After much warning, ratings agency S&P Global Ratings has downgraded South Africa to sub-investment grade on Monday, 3 April 2017. This comes only days after President Jacob Zuma made the highly unpopular decision to sack Finance Minister, Pravin Gordhan, and his deputy, Mcebisi Jonas.
Junk status became a buzz word in South Africa in June of 2014, when Standard & Poor’s first downgraded South Africa’s sovereign foreign currency rating – which is what determines the creditworthiness of the country – to BBB-, which is only a single level above so-called “junk” status. Fitch lowered its ratings outlook for South Africa to negative on the same day, following suit from Moody’s negative outlook in 2011.
When news broke of a fraud case being brought against Pravin Gordhan in 2016, speculation that president Zuma has his knife in for the finance minister became even more rife, and the threat of the country being downgraded to junk status emerged from its cave once again.
When a country is downgraded to junk status, it essentially means that the country is not a “good” or “stable” place to invest. This doesn’t simply mean that investors are merely hesitant to invest in a country (which they are), but that many professional investors, like asset managers and hedge and pension funds, are obstructed from investing in a country by policy, not just by choice.
What happens now?
We have already seen the rand reacting to the news of the downgrade. A weakened rand will likely lead to higher inflation rates and increased interest rates by the South African Reserve Bank, which has an immediate effect on consumers, as the cost of borrowing money becomes higher. Considering South Africa has some of the highest debt levels among developing countries and emerging markets, this is not good news. Junk status leads to a vicious cycle of borrowing more to repay debts that are already owed, both domestically and internationally.
Austerity measures are often taken to soften the blow of junk status – this means that higher taxes and spending cuts are necessary to reduce budget deficits and restore investor confidence. Still, living costs will probably increase, with increases in food, fuel and transport prices.

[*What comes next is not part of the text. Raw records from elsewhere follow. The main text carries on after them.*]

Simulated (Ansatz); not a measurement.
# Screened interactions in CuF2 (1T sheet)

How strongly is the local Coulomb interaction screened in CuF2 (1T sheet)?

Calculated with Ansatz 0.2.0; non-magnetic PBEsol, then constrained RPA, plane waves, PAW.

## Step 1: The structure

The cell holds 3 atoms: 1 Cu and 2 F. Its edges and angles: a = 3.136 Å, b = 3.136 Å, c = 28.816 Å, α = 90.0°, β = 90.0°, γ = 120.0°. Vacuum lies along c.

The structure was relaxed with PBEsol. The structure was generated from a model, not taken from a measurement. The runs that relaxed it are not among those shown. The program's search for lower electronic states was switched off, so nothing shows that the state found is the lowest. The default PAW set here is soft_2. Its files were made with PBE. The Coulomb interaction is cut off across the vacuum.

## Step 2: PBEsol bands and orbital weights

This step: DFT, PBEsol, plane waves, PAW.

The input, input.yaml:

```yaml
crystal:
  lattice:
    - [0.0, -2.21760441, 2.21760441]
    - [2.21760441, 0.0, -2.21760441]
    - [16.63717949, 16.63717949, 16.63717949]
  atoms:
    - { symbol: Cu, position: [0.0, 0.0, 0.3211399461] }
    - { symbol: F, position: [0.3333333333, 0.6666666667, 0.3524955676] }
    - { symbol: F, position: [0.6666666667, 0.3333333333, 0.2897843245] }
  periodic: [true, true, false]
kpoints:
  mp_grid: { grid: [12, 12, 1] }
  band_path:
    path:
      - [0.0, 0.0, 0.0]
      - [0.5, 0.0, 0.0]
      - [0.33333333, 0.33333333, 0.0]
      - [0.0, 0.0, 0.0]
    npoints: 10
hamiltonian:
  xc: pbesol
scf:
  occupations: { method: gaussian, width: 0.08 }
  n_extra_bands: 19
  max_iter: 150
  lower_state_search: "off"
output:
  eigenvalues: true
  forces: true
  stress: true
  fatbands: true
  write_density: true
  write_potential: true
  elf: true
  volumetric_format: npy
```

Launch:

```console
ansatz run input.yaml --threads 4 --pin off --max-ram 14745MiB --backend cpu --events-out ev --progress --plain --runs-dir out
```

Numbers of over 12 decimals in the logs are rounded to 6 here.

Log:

Getting back to investment grade isn’t something that happens overnight – the average time it takes for a country to recover and restore investor confidence is approximately 7 to 8 years.
So, what is the normal South African consumer to do in these potential lean years?
• If it is at all possible, avoid making debt. Check out these and these tips.
• Even if you’re in the lucky position where you haven’t really ever had to set up a budget, start doing so now. Find tips here, here, and here. And save!
• It takes a little more effort, but shop around for deals and compare prices.